Module 4 Atom Transfer Radical Polymerization

How to choose proper reaction conditions to conduct ATRP? What would be the fraction of terminated chains?

Adapted with permission from Macromolecules 2003, 36, 6, 1843-1849, Copyright © 2003 American Chemical Society.

2 Module objectives

  • Predict how would the polymerization result change when the reaction condition of an atom transfer radical polymerization (ATRP) is varied.
  • Explain the reason of the change.

3. Classroom implementation ideas

Virtual experiments

Series I to IV are normal ATRP.

Use this link for normal ATRP with pre-loaded default parameters: Normal ATRP

Every time when you open the simulator, it is set at the default condition. After each series of experiments, close the simulator and reopen it to reset to the default condition.

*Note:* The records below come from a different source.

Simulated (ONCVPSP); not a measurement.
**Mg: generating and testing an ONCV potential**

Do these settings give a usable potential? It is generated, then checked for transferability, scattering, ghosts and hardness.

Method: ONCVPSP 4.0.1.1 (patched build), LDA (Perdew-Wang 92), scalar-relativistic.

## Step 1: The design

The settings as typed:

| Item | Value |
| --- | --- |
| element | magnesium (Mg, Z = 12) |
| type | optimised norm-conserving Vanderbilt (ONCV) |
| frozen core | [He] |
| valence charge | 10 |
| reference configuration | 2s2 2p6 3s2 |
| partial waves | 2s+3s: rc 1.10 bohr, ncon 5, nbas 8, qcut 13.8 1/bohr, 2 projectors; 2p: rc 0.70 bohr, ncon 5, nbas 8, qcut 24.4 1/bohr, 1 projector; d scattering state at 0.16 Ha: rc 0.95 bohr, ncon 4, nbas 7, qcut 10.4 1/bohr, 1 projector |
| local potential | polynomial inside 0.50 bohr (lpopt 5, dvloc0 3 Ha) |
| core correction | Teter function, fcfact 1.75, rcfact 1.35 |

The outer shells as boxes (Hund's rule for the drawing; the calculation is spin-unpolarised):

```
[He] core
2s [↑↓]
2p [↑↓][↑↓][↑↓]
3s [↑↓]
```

For each series of experiments, change the parameters accordingly and observe how would the polymerization results change.

  1. Increase initial CuI concentration 0 to 0.0275.
  2. Increase initial CuII concentration 0 to 0.0275.
  3. Keep [CuI]/[CuII] constant and change both in the range 0 to 0.0275.
  4. Increase initial RX concentration 0.0055 to 0.135.

Series V to VII are ICAR ATRP.

Use this link for ICAR ATRP with pre-loaded default parameters: ICAR ATRP (This is the same simulator as above, simply with different initial values of parameters.)

Before starting each series of experiments, close and reopen the simulator (use the second link above) to reset the parameters.

The default conditions for ICAR ATRP differ from those of normal ATRP in the following ways: the polymerization type (Poly_type) is changed from ‘normal’ to ‘icar’, both k_a_0_atrp and k_a_atrp are increased from 9.6 to 96, and the values of both c0_CuI and c0_CuII are set to 0.0001. By using the second link provided above, these parameters will be automatically loaded for ICAR ATRP, so you do not need to adjust them manually.

For each series of experiments, change the parameter accordingly and observe how would the polymerization results change.

  1. Increase AIBN initial concentration, i.e., c0_TI, 0.00069 - 0.0069 (After each experiment, can change Poly_type to ‘conven’ to compare ICAR ATRP with conventional radical polymerization)
  1. Increase initial CuI concentration 0 - 0.000275
  2. Increase initial CuII concentration 0 - 0.000275

Questions:

In each series experiments, how do the following results change? Explain why.

  1. Number of polymers A) increase B) no change C) decrease

  2. Rate of polymerization (percent of monomer conversion vs time) A) increase B) no change C) decrease

  3. Number average molecular weight at the same monomer conversion A) increase B) no change C) decrease

4. Example practice questions

  1. Which of the following statement is true?
    A. In an ICAR ATRP process, the number of polymers mainly depends on the amount of AIBN added to the system.
  1. In an ICAR ATRP process, the theoretical molecular weight of resulting polymers increases linearly with the monomer conversion, thus the number of polymer molecules must also increase linearly with the monomer conversion.
  2. In an ICAR ATRP process, the number of polymers mainly depends on the RX type initiator added to the system. The decomposition of AIBN would slightly increase the number of polymers.
  3. In an ICAR ATRP process, the decomposition of AIBN adds more monomer chains to the system, which would cause the actual number average molecular weight to be slightly larger than the theoretical value.

  1. How to calculate the number average molecular weight for a normal ATRP and for an ICAR ATRP, knowing the initial concentrations of RX and monomer, monomer conversion, and the molecular weight of the monomer?

  2. Comparing a conventional radical polymerization and an ICAR ATRP process, which of the following statement(s) is (are) NOT true? The common reagents and their concentrations used in the ICAR ATRP and in conventional radical polymerization are the same. In ICAR ATRP, RX and a trace amount of Cu catalyst are added while in the conventional radical polymerization, they are absent. The reaction temperature and reaction time are the same.

  1. The monomer conversions in both cases are more or less the same.
  2. The amount of termination in both cases is more or less the same.
  3. The numbers of polymers in both cases are more or less the same.
  4. The number average molecular weights of the resulting polymers in both cases are more or less the same.